It’s a question that not many people know the correct answer to, so here it is. Generally speaking the answer is on or around St. Andrew’s Day which is the 30th November. A more definitive answer can be found in “Tables and Rules for the Moveable and Immovable Feasts” in the “Book of Common Prayer” for the Church of England.
Advent Sunday is the Sunday on which the Church commences the celebration of the pending birth of Jesus on Christmas Day. The “Rules to know when the Moveable feasts and Holy Days Begin” states that : – “Advent Sunday is always the nearest Sunday to the Feast of St. Andrew, whether before or after.” Advent Sunday could only fall on any day from and including 27 November to and including 3rd December.
A further table “Lessons Proper for Sundays” has a sub-heading “The Sundays of Advent” and under this it lists four Sundays. Thus the period of Advent consists of four Sundays.
The answer to the question
As Christmas is a Christian religious celebration the answer to the above question is “Advent Sunday” which we now know is the fourth Sunday before Christmas and will fall on any of the days from 27 November to 3 December.
If these assumptions are correct then this would be a world wide standard, not just Australia.

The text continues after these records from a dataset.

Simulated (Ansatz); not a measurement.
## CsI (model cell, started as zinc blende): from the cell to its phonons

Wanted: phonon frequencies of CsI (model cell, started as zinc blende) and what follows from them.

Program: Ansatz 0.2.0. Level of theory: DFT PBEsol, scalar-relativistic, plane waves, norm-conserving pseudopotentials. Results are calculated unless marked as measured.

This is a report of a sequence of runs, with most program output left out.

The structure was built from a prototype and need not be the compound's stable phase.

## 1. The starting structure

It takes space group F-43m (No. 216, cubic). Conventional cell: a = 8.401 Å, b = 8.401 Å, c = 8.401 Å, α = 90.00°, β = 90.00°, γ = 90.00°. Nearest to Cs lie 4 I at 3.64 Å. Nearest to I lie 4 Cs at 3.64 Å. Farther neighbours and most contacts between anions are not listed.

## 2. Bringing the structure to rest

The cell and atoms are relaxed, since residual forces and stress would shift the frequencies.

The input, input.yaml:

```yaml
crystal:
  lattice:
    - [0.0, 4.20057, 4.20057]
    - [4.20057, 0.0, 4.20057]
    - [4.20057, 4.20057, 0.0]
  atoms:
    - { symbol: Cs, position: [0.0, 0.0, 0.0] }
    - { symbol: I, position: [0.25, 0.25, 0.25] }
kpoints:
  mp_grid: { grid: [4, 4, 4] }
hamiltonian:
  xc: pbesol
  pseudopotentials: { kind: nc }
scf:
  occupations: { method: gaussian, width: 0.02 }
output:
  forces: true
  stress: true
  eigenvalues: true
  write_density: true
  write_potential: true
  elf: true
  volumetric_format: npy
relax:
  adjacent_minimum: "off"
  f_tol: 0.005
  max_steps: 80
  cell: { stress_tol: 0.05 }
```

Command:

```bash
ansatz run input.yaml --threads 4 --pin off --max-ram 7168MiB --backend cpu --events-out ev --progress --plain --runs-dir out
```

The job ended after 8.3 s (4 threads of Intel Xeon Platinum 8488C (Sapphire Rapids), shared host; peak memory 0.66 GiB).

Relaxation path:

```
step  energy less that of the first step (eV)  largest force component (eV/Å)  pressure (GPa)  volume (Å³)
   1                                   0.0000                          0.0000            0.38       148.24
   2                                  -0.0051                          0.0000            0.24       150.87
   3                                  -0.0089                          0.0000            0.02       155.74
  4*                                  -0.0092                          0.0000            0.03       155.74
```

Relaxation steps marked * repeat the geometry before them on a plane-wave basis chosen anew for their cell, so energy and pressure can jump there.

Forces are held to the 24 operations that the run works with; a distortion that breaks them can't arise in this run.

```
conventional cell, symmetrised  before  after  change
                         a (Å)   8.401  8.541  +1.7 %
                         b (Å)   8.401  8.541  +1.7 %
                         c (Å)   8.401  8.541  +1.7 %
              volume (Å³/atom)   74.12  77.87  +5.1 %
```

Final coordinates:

Taking Christmas lights down happens on The Feast of the Epiphany which is on 6 January, after the Twelve Days of Christmas. The Twelve Days of Christmas is the festive Christian season, beginning on Christmas Day (25 December), that celebrates the birth of Jesus Christ, as the Son of God. This period is also known as Christmastide. This is different from the Octave of Christmas, which is the liturgical time from Christmas Day until the Solemnity of Mary on 1 January. The Twelfth Day of Christmas falls on 5 or 6 January depending which tradition is followed. There is similar confusion about the date of Twelfth Night which is commonly held to be 5 January but some hold that it is 6 January. The Feast of the Epiphany is on 6 January which celebrates the visit of the Wise Men (Magi) and their bringing of gifts to the child Jesus. In some traditions, the feast of Epiphany and Twelfth Day overlap.
So there, you are now informed officially.
By the way, please do not use Xmas, as it is considered disrespectful by many Christians. The Cambridge Guide to Australian English Usage states that the spelling should be considered informal and restricted to contexts where concision is valued, such as headlines and greeting cards. The Christian Writer’s Manual of Style, while acknowledging the ancient and respectful use of “Xmas” in the past, states that the spelling should never be used in formal writing.